Reputation: 121
I have a PostgreSQL database with 4 tables - Table A, B, C and D. Table A has three columns which are IDs from the other three tables.
Something like this:
TABLE A
--------------------------
| id | B_id | C_id | D_id |
---------------------------
I already have several thousand rows of data in tables B, C, D, and now want to generate an insert script for table A, by selecting data from the other 3 based on some conditions.
I tried as follows:
INSERT INTO A (B_id, C_id, D_id) VALUES ((SELECT id FROM B WHERE CONDITION), (SELECT id FROM C WHERE CONDITION), (SELECT id FROM D WHERE CONDITION)),((SELECT id FROM B WHERE CONDITION), (SELECT id FROM C WHERE CONDITION), (SELECT id FROM D WHERE CONDITION)),((SELECT id FROM B WHERE CONDITION), (SELECT id FROM C WHERE CONDITION), (SELECT id FROM D WHERE CONDITION)), ....;
However, with a big amount of rows this takes ages and then fails.
I am wondering if I'm doing this right and if not, what would be the most efficient way of achieving what I want.
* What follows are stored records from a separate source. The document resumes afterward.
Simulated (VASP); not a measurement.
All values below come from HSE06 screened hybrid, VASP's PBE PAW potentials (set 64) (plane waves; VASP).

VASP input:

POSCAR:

More detailed info and example data
Accounts
---------------------------------------------
| id | firstName | lastName | email (unique)|
---------------------------------------------
1 Account One [email protected]
Groups
----------------------
| id | name (unique) |
----------------------
1 Group One
Titles
----------------------
| id | name (unique) |
----------------------
1 Title One
Table A then contains an id from each of these as mentioned:
A
------------------------------------
| id | accountId | groupId | titleId
------------------------------------
1 1 1 1
For each account (each unique email), I programmatically generate an insert statement
INSERT INTO A (accountId, groupId, titleId)
VALUES (
(SELECT id FROM accounts WHERE email = {EMAIL}),
(SELECT id FROM groups WHERE name = {groupName}),
(SELECT id FROM titles WHERE name = {titleName}))
As mentioned there will be several thousand (aprox 15000) insert statements generated. The condition values are programmatically added from some parsed data in my script.
The select statements will always return exactly one row because where conditions are done on columns with unique constraints. Therefore each account email should have exactly one combination of account + group + title in table A.
Upvotes: 2
Views: 744
Reputation: 15614
Create single temporary table for all {EMAIL}, {groupName}, {titleName}
triplets and fill it. Lets say it would be:
create temp table filler (
email text,
group_name text,
title_name text);
insert into filler values
('email1', 'group1', 'title1'),
('email2', 'group2', 'title2'),
....
('emailn', 'groupn', 'titlen');
Or use copy
.
Then insert values in single statement using it:
insert into A (accountId, groupId, titleId)
select a.id, g.id, t.id
from
filler as f
left join accounts as a on (f.email = a.email)
left join groups as g on (f.group_name = g.name)
left join titles as t on (f.title_name = t.name);
PS: Indexes on accounts.email
, groups.name
and titles.name
could be useful.
Upvotes: 1
Reputation: 1269463
Your values expression is set up to insert exactly one row. Each subquery is a scalar subquery that can return at most one row. The overall query will fail, if any of them return more than one row.
Perhaps you want a Cartesian Product of the values returned by all subqueries. If so, use insert . . . select
:
INSERT INTO A (B_id, C_id, D_id)
SELECT b.id, c.id, d.id
FROM (SELECT id FROM B WHERE CONDITION) b CROSS JOIN
(SELECT id FROM C WHERE CONDITION) c CROSS JOIN
(SELECT id FROM D WHERE CONDITION) d;
Run the SELECT
first to be sure it generates the rows you intend to insert.
Upvotes: 0